Cricket’s technical complexities make it especially delightful to its fans, and rewarding to coach. I learned my method from a Gujarati friend, Arvind Pujara, who, by tossing hundreds of balls a day to his son, Cheteshwar, helped him become one of the world’s best batsmen. My son does not need to reach anything like those heights for our practice to be deeply satisfying; in fact, Arvind swears he was always motivated by simple love of watching his son play, not by the prospect of the enormous wealth he has since made from the game. I find that easy to believe. To see confidence flood into my son’s driving off the front foot (Arvind says to forget about back-foot play for now) is an experience as good, I think, as fatherhood can get.

But there is another pleasure to our practice, and that is the reaction it draws from the dog walkers who cut across the pitch. Occasionally one gives a murmur of recognition but most have no idea what our game is. In one of America’s more cosmopolitan suburbs, this is astonishing: cricket is not only the world’s most popular game of bat and ball, but it also has a long history in America.

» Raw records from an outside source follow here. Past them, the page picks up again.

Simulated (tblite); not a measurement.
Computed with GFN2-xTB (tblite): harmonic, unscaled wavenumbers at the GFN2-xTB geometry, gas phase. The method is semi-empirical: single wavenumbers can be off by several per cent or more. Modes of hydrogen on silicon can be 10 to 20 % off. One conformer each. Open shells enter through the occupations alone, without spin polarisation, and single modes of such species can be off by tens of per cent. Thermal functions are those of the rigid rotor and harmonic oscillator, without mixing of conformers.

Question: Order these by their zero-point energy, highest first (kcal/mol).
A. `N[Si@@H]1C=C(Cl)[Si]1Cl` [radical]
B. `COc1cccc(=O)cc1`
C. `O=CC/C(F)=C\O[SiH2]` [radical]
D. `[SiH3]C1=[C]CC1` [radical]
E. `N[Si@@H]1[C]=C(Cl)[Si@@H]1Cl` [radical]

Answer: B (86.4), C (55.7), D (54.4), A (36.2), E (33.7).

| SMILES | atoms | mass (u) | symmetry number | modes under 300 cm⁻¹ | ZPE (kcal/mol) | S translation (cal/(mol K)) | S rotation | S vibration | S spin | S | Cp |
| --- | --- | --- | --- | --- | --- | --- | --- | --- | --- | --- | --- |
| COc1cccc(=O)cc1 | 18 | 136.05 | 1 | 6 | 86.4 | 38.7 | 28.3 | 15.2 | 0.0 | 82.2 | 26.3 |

It was America’s first organised sport, played in New York, Boston, Philadelphia and elsewhere for much of the 18th and 19th centuries. The earliest surviving report of a public cricket match in America tells of an encounter between a New York XI and a London XI in 1751. Three years later, the game’s laws were formalised in America, after Benjamin Franklin, a keen cricket fan, brought a copy of them back from England.

America’s cricketers were for the most part well-heeled and Anglophile, yet they could gather a crowd. Cricket’s first international contest, a match between America and Canada in New York in 1844, was watched by an estimated 20,000 people. It was not until the civil war, when the army of the North spread baseball through its ranks, that this younger, simpler, more intuitive game clearly superseded cricket in America’s sporting affection. After that, cricket’s demise was steep.

Philadelphia once had 100 cricket clubs; by around 1910 almost all had folded. Politics probably had a hand in that, albeit to a much lesser degree than in Ireland, where cricket was violently extinguished by nationalists around the same time. Some Americans considered baseball best because it was home-grown. “It’s our game,” Walt Whitman said of it. “That’s the chief fact in connection with it: America’s game.”

Yet that preference was typically based on an idea of America as a dynamic, thrusting place, which baseball reflected better than the leisurely cricket of the time; baseball captured the “snap, go, fling of the American atmosphere,” Whitman said. The result, in an introspective country with a genius for mythologising its culture, was a surging national enthusiasm for baseball that exterminated all rivals.

There is a surviving tradition of cricket-writing from America; but it tends to focus on the game’s absence, sometimes in ways that are revealing of other national peculiarities. One historian describes the cricket played by West Indian immigrants to New York, before the civil-rights movement, as a protest against the racism that then pervaded American sport.

My practices with my son, it pains me to acknowledge, have become tinged with protest too. For six months or so, he loved them, and for more than the joy of laying bat on ball. Like generations of cricketing exiles to America, he found in the game’s unappreciated excellence a way to feel confident about his own sense of unbelonging. But that feeling is fading with his English accent. He likes his school and he likes his classmates much better now. He is less into cricket and even wonders if he might prefer baseball. At least he is happy.